UEFA president Aleksander Ceferin will not be re-elected for a record-breaking fourth term because he has confirmed he will step down in three years’ time. The announcement was made despite a UEFA vote to change its rule to allow the Slovenian to stand and prolong his tenure.
The vote approved the 56-year-old to run again and potentially remain in his role until 2031. No UEFA president has ever served for more than 10 years, and Ceferin is already due to surpass that mark when his current tenure ends in 2027.
The incumbent will now however leave European football’s governing body then after confirming his exit. England’s Football Association were among the small minority of domestic bodies to vote against Ceferin being permitted to be re-elected.
“I decided around six months that I am not planning to run in 2027,” Ceferin confirmed on Thursday. “The reason is that after some time every organisation needs fresh blood, but mainly because I was away from my family for seven years now.
“I intentionally didn’t want to disclose my thoughts before, because firstly, I wanted to see the real face of some people and I saw it. I have a beautiful life in football, I have a beautiful life outside of football as well.”
It was previously prohibited for a UEFA president to stand for more than three terms. Yet 49 of the 55 UEFA associations voted in favour of a motion to change the rules so that he could remain in the position.

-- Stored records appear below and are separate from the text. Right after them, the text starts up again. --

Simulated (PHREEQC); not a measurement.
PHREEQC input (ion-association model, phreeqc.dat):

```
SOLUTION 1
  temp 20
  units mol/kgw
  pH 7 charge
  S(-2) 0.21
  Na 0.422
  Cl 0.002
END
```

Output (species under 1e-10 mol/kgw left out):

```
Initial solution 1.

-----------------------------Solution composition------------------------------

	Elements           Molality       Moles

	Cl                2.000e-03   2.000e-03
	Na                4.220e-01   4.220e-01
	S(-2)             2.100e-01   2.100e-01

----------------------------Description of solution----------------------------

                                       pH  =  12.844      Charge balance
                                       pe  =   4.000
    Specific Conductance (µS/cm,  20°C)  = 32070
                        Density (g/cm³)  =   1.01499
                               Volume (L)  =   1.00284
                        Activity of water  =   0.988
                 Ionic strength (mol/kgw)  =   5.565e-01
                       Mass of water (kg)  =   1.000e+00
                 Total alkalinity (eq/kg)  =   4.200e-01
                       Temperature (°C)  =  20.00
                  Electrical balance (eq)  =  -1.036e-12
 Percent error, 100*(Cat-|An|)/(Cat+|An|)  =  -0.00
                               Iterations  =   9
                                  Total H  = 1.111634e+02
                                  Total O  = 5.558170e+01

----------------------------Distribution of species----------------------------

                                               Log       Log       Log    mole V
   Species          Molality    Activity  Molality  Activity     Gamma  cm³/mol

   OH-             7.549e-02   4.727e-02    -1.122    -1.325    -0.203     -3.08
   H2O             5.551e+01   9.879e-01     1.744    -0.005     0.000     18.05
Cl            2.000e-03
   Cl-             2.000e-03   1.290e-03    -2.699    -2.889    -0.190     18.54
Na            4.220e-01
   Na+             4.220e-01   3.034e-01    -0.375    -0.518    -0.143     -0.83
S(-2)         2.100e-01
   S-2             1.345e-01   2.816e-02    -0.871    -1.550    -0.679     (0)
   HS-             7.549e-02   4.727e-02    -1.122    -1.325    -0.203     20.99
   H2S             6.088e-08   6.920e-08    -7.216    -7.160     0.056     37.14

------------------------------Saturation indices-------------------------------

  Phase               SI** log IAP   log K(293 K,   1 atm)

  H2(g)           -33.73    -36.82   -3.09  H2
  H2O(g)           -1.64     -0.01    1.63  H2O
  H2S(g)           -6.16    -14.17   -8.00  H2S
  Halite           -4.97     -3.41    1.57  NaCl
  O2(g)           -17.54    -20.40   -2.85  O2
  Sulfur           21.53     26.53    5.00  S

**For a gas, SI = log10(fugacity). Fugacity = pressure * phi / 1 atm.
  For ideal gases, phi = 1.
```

Officially, the motion was to ignore Ceferin’s partial first term in charge, which arose after Michel Platini and interim successor Angel Maria Villar were ousted. Platini stepped down in May 2016 after being banned by FIFA.
Mark Bullingham, chief executive of the FA, was among those six to oppose the change at the UEFA Congress in Paris on Thursday.
The FA said: “We requested and voted for the statute changes to be tabled separately, but this was not supported by a sufficient majority and we respect that.